The Communication of Folklore

Dr. Susan Davis
Professor; jointly appointed in the Graduate School of Library and Information Science
Joined the department in 2007

Folklore is informal, interpersonal communication through traditions and customs; it is spread by word of mouth and face to face. Dr. Davis, who holds a joint appointment in the Department of Communication and the Graduate School of Library and Information Science, studies the preservation of customs as well as the contemporary meaning of folklore. Interested in learning about her current research? Keep reading!

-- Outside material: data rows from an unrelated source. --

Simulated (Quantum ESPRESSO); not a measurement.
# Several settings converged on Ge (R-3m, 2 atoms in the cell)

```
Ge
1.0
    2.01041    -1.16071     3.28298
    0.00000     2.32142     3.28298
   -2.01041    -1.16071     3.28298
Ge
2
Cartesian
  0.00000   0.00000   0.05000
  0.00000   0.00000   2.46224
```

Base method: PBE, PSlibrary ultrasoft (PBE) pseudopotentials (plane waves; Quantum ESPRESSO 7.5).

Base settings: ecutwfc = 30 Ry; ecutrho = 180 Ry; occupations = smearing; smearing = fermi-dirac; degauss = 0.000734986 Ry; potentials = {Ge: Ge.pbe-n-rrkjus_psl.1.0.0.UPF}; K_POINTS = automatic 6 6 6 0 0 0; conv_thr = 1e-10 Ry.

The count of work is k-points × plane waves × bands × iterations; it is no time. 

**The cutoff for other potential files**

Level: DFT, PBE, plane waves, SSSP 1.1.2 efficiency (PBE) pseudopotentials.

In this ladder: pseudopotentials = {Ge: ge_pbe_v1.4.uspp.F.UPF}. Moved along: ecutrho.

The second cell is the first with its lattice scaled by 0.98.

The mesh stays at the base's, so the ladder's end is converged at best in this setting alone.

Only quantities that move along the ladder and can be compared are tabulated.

1. How did you become interested in folklore and communication? Why is that topic important to understand?
I became interested in folklore (a special kind of communication) as an undergrad at the University of Pennsylvania in the 1970s. I got an M.A. in Folklore in 1980, and finished a Ph.D. at Penn in Folklore and Folklife in 1983. There weren't a lot of jobs in the early 1980s (a bad recession, almost as bad as today’s) so I got a job teaching Communication as a specialist in ritual and performance at UC San Diego. I taught there until I came here in 2001. Because I was teaching in a Communication Department, I had to be a kind of communication anthropologist, studying the how and why of what people are doing when they are communicating ritually, musically, customarily, and in stories and other oral face-to-face forms. And, with a long-standing interest in history, I also researched and taught courses on the history of communication, culture and consumption. So folklore let me start with a very complex field -- we sometimes define it as artistic communication in small groups -- and branch out, too, into more areas of culture and communication.

My first book was about parade and demonstration traditions as communication; my second book was a study of the theme park industry, so it focused on popular culture, performance, and mass communication. My forthcoming book on Gershon Legman is a study of an independent folklore scholar at mid-century. University of Illinois Press will bring it out 2015.

2. Why did you choose to study Gershon Legman (1917-1999), social critic, folklorist of sex, and historian of censorship? Have you come across any interesting or surprising information?
Legman’s entire output was surprising information, which he called "erotic folklore," and I think it may make more sense if called "the folklore of sex." By this he meant songs, jokes, stories, ideas, practices, sayings, customs - - that flew beneath the radar of the proper, religious, and staid. He dealt with the folklore of the suppressed, obscene, censored, and he had a great deal of trouble publishing his work due to censorship of the time (1930-1980). Much of what he studied seems tame now, but was not publishable until after the mid-1970s. So his work sheds light on American cultural history. He is also kind of a marginal cultural producer and critic, and so I think his work, which is often angry and polemical about censorship, lets us see cultural critique in the 1950s and 1960s from a new angle.

3. What are the benefits of your joint appointment with the Department of Communication and the Graduate School of Library and Information Science?
A lot - I get to work with very bright students in LIS interested in cultural preservation and archiving, and in deep questions of preservation and dissemination of cultural materials. Of course these are Communication questions, too. I get a lot out of working in Communication because I engage very smart students who are interested in everyday processes of meaning-making.

4. What is one thing you would like undergraduates to know about your research, your findings, or your role as a professor?
I'd like undergrads to know that in my classes they will be asked to do actual folklore analysis to look thoughtfully and critically at the seemingly ordinary, and that this quickly becomes fascinating and revealing of how our world works. I really like to see students doing their own cultural research, especially outside the library -- although I love our library.